HaxeFoundation / haxe

Haxe - The Cross-Platform Toolkit
https://haxe.org
6.15k stars 656 forks source link

Analyzer Fusion order of operations #10842

Open Simn opened 1 year ago

Simn commented 1 year ago

I noticed that the analyzer's fusion module struggles with a particular pattern:

@:analyzer(fusion_debug)
function main() {
    var a = getValue();
    var b = getValue();
    var c = [a, b];
    trace(c);
}

@:pure(false)
function getValue() {
    return 1;
}

Here's what happens:

  1. It attempts to fuse a, but fails due to the side effect on var b = getValue().
  2. It then attempts to fuses b, and succeeds.
  3. Because something has changed, the algorithm re-enters and then successfully fuses a.

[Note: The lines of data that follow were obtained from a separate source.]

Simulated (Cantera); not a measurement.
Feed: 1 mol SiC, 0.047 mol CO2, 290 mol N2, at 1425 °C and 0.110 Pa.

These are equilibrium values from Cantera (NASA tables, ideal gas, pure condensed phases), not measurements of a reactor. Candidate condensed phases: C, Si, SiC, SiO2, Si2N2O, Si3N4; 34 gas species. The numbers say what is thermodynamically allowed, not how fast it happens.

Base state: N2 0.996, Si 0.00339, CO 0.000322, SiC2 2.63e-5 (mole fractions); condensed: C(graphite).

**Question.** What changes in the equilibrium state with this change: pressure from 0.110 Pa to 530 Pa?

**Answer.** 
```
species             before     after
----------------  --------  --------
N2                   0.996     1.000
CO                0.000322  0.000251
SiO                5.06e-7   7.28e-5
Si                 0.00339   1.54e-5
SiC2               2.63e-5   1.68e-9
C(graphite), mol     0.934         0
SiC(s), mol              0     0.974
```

While this doesn't look particularly bad at first glance, it scales really poorly. The problem is that every additional variable causes an additional pass to be run over the entire expression. This is facilitated by the transformer generating lots of temporary variables which are then fused together.

I'm thinking that forward searching is generally the right approach for this algorithm, but subsequent variables should first be "collected" and then processed in reverse order.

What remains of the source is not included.